June 12, 2019

5 Ways to Make Your Web Development Portfolio Stand Out

Your portfolio is a showcase of your most important web development work. Throughout your career as a developer, from your very first dev job onwards, you'll want to be able to make a strong impression on hiring managers, partners, and clients. A portfolio demonstrates the technologies you use, how you apply them, and the most impressive things you've built recently. But portfolios vary a lot in quality and they can make or break your job search. How do you make a powerful, compelling portfolio? We asked Thinkful's experts and here are the 5 key points they shared to make your web development portfolio stand out.


1. Make an attractive but simple design.

You want to hit the middle ground here. Kaleidoscopes are eye-catching and attractive, but they're anything but simple. A blank white page is simple, but not compelling. As a developer, you want to exercise some design skills and have a clear, functional portfolio with an inviting color scheme. Every design element should draw attention to who you are, what you're capable of, and what you've built. Together, it should leave the reader with the impression that you've built great things, are eager to build more, and are worth working with. Design can feel more subjective than other fields — bad designs don't throw syntax errors when you try to run them. Thinkful's Web Development Bootcamp students always have their portfolios reviewed by teams of UX experts and designers, who give feedback based on years of experience, contact with hiring managers, and proven results.

2. Put your best work forward.

Avoid basic 'learner' apps and clones of other websites. Few hiring managers will be impressed to see that you've created the seven-hundredth copy of AirBnB they've seen in their applicant pool, or the "hello, world!" alert you made as your first JavaScript exercise. Show them original apps that you've built from scratch. Thinkful requires students to create capstone projects, which you build alongside your personal mentor. Together, you two work 1-on-1 to come up with an idea for a production-grade app, decide on the scope of the project and the features it will require, and then you build it. In order to get approved, each app needs to work smoothly, have a clear and appealing user experience, and follow best practices. Capstone projects impress hiring managers every day. Whether you're Thinkful student building capstones or you're learning another way, make sure that you're sharing something great.

3. Explain what you're capable of.

"I'm a web developer" doesn't cut it. What stack do you work best with? Better yet, what sort of problems do you excel at solving and in which industries? Have a clear description of every project you've built and elaborating on which technologies you chose to build it. That gives a hiring manager a clear picture of what you can do. Sharing code you've written is also a key ingredient. Thinkful places heavy emphasis on graduates being able to articulate why their code does what it does — they think this is a driver of their 93% placement rate and $19,088 average salary increase.

4. Know your market.

Do thorough research of your local job boards and find out what sort of web developers are being sought out in your market. Then, position yourself accordingly. Like design, this is an area with a lot of subjectivity. How can you tell if you're positioned well to work at an agency, a startup, or an established corporation? In some cases, it comes down to copy, but there's more to it. It's usually useful to get feedback from someone with a lot of connections. Career Services handles this for Thinkful students. With extensive connections to employers around the world, they are able to get direct feedback on what employers are looking for, and they pass that information along to you.

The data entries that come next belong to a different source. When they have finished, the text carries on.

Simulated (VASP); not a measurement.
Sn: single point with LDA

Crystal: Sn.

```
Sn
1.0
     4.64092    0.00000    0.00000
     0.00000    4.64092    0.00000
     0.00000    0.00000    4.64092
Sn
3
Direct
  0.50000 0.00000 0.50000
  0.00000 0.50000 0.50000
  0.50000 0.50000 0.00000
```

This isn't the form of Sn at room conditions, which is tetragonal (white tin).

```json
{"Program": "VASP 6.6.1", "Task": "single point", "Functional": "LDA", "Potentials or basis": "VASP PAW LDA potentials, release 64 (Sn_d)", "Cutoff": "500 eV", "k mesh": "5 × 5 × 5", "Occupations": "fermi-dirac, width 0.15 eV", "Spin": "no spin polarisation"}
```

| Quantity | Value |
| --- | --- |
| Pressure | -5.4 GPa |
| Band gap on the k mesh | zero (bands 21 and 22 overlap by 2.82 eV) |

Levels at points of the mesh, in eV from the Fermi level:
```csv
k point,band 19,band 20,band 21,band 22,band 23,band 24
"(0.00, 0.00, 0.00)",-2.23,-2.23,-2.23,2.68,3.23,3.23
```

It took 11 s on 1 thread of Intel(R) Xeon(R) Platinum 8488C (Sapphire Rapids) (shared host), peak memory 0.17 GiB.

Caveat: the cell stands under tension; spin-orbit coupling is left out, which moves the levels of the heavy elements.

5. Give them a way to contact you!

Imagine having a great portfolio, but you link to an email address that you never check, or forget to share your LinkedIn information, or don't link to your GitHub. People really do make this mistake. Always make sure your portfolio has up-to-date contact information!


Having a great portfolio is key. Not only is it important for getting a hiring manager's attention, it's also great to make sure you stand out from other applicants. That doesn't just mean being the best of the newly-minted developers: Thinkful has seen graduates with particularly strong portfolios compete with people who have multiple years of industry experience. No matter where you learn or what your experience is, use these 5 tips to having a great portfolio.